My dear President Buhari, with a Nigeria that has become weakened from multi-dimensional divisions along ethno-geographic and religious fault lines, which is severely challenged by a chronic economic malaise; heightened insecurity on all fronts, with a large swathe of the national territory governed by non-state actors, the current nationwide protest to end the SARS unit of the Police, is an early warning sign that Nigeria is at the end stage of state failure. The EndSARS protest, which is actually a euphemism for “end bad governance” is in a reality a popular revolt by the Nigerian people against a political leadership that has deprived them of their right to good governance. Like suicidal thoughts are to a depressed mind, revolutionary ideals have been embraced by the economically depressed Nigerian people, who your government has denied any hope of dsalvaging the situation. Mr. President, contrary to the insinuations of some elements in your government, the EndSARS protest is NOT being sponsored by your political opponents, either within or outside your ruling All Progressives Congress (APC). The EndSARS protest, which is a crowdfunded movement by the millions of suffering Nigerians, whose plights are made more hopeless by electoral banditry, is an unfolding revolution that is organically driven by people power.
Mr. President, in the ranks of the EndSARS protesters are some of your erstwhile ardent young supporters, whose emotional, material, moral and spiritual investment in your presidency has not yielded the dividends of democratic good governance to since in five years. Thoroughly disappointed in your inability to deliver on your promise of change, many of them are taking advantage of the EndSARS protests to ventilate their pent up anger and frustration with endemic bad governance. Therefore, Mr. President, the on-going protest movement across the country is nothing but a popular revolt of the Nigerian people, which like a egg must be handled with utmost care because once it’s cracked it cannot be put together again. Similarly, any attempt to forcefully crush the protests as you would do a rebellion, would be akin to beating a child and preventing him/her from crying at the same time and this may make the crying children resort to preventing you from beating them by seizing the cane from your hands.
However, Mr. President, there is a way out of the predictable social upheavals and breakdown of law and order, which is in no one’s interest (including the protesters) and will only serve the criminal interests of armed groups such as Boko Haram, Ansaru, Killer Herdsmen, Niger Delta militants and other terror groups that will emerge from the shadows to fill the vacuum created by the collapse of constituted authority. To avert all possible “avertables” and halt Nigeria’s rapid slide into a failed state, and the anarchy that may arise therefrom, you must, as president and commander-in-chief take certain critical steps urgently to restore hope, confidence and trust in constituted authority, as well as usher in an atmosphere of national unity among Nigerians.
Whereas, it has been my considered view that the problem of Nigeria is not so much about the structure but its operation, it has become important to take a second look at the issue of restructuring. Mr. President, the agitation for restructuring has become heightened precisely because its operation in the last five years of your administration has been the worse in the sixty years of Nigeria’s independence.
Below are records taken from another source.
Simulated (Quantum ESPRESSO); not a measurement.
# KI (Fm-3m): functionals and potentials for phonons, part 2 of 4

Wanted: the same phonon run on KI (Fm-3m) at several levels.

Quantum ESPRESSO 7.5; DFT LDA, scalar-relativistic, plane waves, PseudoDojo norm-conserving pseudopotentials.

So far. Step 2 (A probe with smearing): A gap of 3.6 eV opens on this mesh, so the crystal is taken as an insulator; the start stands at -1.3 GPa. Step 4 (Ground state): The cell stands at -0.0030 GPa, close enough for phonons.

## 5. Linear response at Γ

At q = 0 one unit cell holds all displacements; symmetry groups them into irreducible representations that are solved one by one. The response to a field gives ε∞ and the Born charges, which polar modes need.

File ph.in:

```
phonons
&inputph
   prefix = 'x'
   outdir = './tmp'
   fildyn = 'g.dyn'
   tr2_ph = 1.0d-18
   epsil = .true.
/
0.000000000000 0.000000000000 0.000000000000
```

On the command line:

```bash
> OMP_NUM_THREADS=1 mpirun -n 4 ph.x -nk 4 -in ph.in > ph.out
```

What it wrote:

In addition to the immediate disbandment of the police killer squad known as SARS, Mr. President, you may consider addressing the Nigerian people directly and speaking on some of the matters arising from the ongoing nationwide protests that borders on the quality of governance. An acknowledgement of some of the failings of your administrations, along with an apology for your inability to improve the lot of the people and a solemn pledge to make amends where necessary will go a long way in calming the people. Considering the fact that it will require a reformed Nigerian government to achieve a reformed police, the demands of the protesters may not be completely met by your current administration. And achieving a reformed Nigerian government that can carry out its primary function of welfare and security for the people can only be realised through a reformed electoral process, which is credible, devoid of subterfuge, malfeasance and banditry, which empowers the Nigerian to freely choose their political leadership at every election cycle.
Dear President Buhari, in your address to the Nigerian people, please restore their lost hope in Nigeria’s electoral management process, which has deprived them of their democratic power to freely hire and fire their political leadership, by reassuring them of your commitment to electoral reforms. This must be followed immediately by expediting executive/legislative action on a draft electoral amendment bill for passage and assent within the period of the protest. Mr. President, in saluting the young people of Nigeria (including your own young children) for uniting with one voice, irrespective of ethno-geographic and religious divides, to ask for a better deal from their elected government, you would urge them to convert their enormous organisational energy – displayed in the EndSARS protests – into a powerful political movement that will take full advantage of your far reaching electoral reforms to elect a political leadership that will start the process of building the Nigeria of their dreams. After sixty years of your generation’s domination of power, 2023 should be the year of a peaceful democratic transfer of power to the young people of Nigeria.
Mr. President, you may also consider dismantling the nepotistic and sectional machinery of your administration and install an all-inclusive government that reflects Nigeria’s ethno-geographic and religious plurality to command national loyalty. A renewed atmosphere of national unity, wherein no individual will be treated less Nigerian than the other on the basis of religion, ethnicity or geography of origin, has become imperative to douse tension and anger in the land. As part of the confidence building measures of your administration, Mr. President may further consider increasing the frequency of his visits to the states of the Nigerian federation across the six geo-political zones, in order to give every section of Nigeria the much needed sense of belonging.
Whereas, it has been my considered view that the problem of Nigeria is not so much about the structure but its operation, it has become important to take a second look at the issue of restructuring. Mr. President, the agitation for restructuring has become heightened precisely because its operation in the last five years of your administration has been the worse in the sixty years of Nigeria’s independence. Therefore, you can no longer ignore the agitations and expressions of concern for a better structure that serves the interests of Nigerians, irrespective of ethno-geographic or religious divides. To this end, after due consultations with the National Council of State and other relevant organs of government, Mr. President, you may consider the setting up of a national conference of the representatives of the peoples of Nigeria to have a dialogue on the formation of a just, equitable and fair structure for the Nigerian state. This avenue for dialogue by different legitimate interest groups will further douse the tension in the land, as it will afford Nigerians the opportunity to “jaw jaw” rather than “war war.” The recommendations from this conference should be forwarded as an executive bill to the National Assembly to effect a constitutional amendment to that effect.
If taken, these few steps will take the wind out of sail of the widespread protest and avert an outright insurrection that may result in the collapse of the Nigerian state as we know it today. In conclusion, as a loyal citizen of Nigeria who supported your aspirations to be president of my country between 2003 and 2015, I want to reiterate the fact that I love my dear President Muhammadu Buhari, but I love Nigeria more.